If Newcastle beat Wimbledon in the tie rearranged when parts of the pitch at Plough Lane vanished in the rain, there will be 13 Premier League teams in the last 16 of the Carabao Cup.
That figure is as high as it has ever been and if you zoom in on the details, five of the seven top-flight teams no longer involved lost in all-Premier League ties. The other two lost on penalties.
So strong are the elite that Arsenal could breeze past Bolton with a 16-year-old in goal and Chelsea’s £415million reserve team could smash five past Barrow in the third round on a night when their Under-21s were across London beating Bromley in the Bristol Street Motors Trophy.
It reinforces what we know is a widening chasm. The three teams promoted to the top flight last year went straight back down and none of those promoted this year have yet won.
The steady rise of the mega-squads has led us to a point of utter domination of the Carabao Cup by clubs who mostly consider it a bit of a nuisance.
Arsenal breezed past Bolton in the Carabao Cup with a 16-year-old in goal and other starlets
The steady rise of mega-squads has led us to a point of utter domination of the competition
Good friends who support Sheffield Wednesday, Birmingham and Swansea tell me how winning the trophy is the fondest memory of their lives watching football.
But the finals since Swansea beat Bradford in 2013 have produced six wins for Manchester City, two each for Manchester United and Liverpool, and one for Chelsea.
Four clubs with other priorities for whom the Carabao Cup is neither here nor there.
Seven of the last 10 finals have been contested by teams from what we regard as the Big Six. The first 12 editions of the plain old League Cup, as it was then, produced 12 different winners and a first major trophy for Norwich, Birmingham, Leicester, Queens Park Rangers, Leeds, Swindon and Stoke.
It has been part of the furniture since 1960, a year when UEFA introduced their second competition – the European Cup-Winners’ Cup – and more than a decade before their third, the UEFA Cup, which has morphed into the Europa League.
And it is entitled to feel aggrieved when UEFA bully it into the margins so the draw for the third round is complicated by a seeding system effectively keeping the strongest teams apart to accommodate more European fixtures.
Just one more layer of assistance for the big clubs to go with all the others (such as five subs and all the technological advances, including the now pristine pitches and better access to better data, diluting the random factors of anything-could-happen cup football).
And at the crux is a contradiction because the EFL represent the other 72 but they need the lustre of the Premier League – and especially the Big Six – because their global appeal boosts broadcasting revenue and attracts sponsors like Carabao, who are committed until 2027.

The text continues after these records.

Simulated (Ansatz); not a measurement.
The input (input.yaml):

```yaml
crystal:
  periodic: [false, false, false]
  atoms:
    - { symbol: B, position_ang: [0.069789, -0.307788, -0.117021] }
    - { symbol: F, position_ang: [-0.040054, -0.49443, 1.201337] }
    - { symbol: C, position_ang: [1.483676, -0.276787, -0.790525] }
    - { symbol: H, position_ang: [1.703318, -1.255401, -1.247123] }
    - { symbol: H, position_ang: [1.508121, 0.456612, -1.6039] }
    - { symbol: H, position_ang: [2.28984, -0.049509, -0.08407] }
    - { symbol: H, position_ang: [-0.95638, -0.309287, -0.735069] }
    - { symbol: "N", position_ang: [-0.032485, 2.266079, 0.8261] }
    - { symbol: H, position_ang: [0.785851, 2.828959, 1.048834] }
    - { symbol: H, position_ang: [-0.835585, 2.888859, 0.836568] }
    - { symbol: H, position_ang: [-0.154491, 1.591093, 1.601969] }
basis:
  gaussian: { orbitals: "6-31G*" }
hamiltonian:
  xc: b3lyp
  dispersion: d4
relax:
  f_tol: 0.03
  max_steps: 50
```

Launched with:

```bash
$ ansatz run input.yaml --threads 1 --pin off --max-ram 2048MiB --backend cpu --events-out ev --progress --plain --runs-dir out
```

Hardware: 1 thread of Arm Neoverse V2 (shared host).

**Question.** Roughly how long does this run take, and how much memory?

The finals since Swansea beat Bradford in 2013 have produced six wins for Manchester City
Supporters of EFL clubs recall how winning the trophy is one of their fondest memories
Executives of the Thai energy drinks company know which clubs attract the most eyeballs to their brand, and they do not include Swansea or Bradford.
And this annual windfall is one of the few reliable financial lifelines still flowing through the football pyramid.
To sever it would be fatal to many smaller clubs at a time when a new wave of owners in the Premier League seem loath to accept responsibility for the wellbeing of the lower leagues or the grassroots of the game.
They are too busy eying money-making opportunities on distant shores to truly care about that sort of thing.
And when stars such as Alisson, Rodri and Son Heung-min tell us they play too much football and should be playing fewer games of a higher calibre, they are not doing it for their love of the Carabao Cup.
All of which leaves a fine old competition spluttering along in the form of glorified reserve-team football right up until the point when 80,000 descend on Wembley and armchair audiences for the final top 3million, and the EFL declare it another resounding success.
Big-name players such as Rodri and Son Heung-min have criticised their hectic calendars
But is it? Wouldn’t the EFL clubs be better served by a competition they might have some hope of winning? Something that might reward the thousands who follow those clubs? Not just serving up something to keep an under-pressure Premier League manager in a job.
If the elite feel they have more lucrative horizons to pursue, let them pay their way out as part of a broader system of redistributed wealth.
Properly compensated within the confines of the Football Governance Bill, the EFL can revive their signature knockout competition as an EFL Cup for the 72 EFL teams.
It won’t help Tottenham or Newcastle end their respective trophy droughts but it would enrich English football with something of a unique identity and a potential showpiece with thrills akin to the play-offs.
With fans at the final to savour the occasion, attending in genuine hope of glory and not in fear of humiliation at the hands of Manchester City.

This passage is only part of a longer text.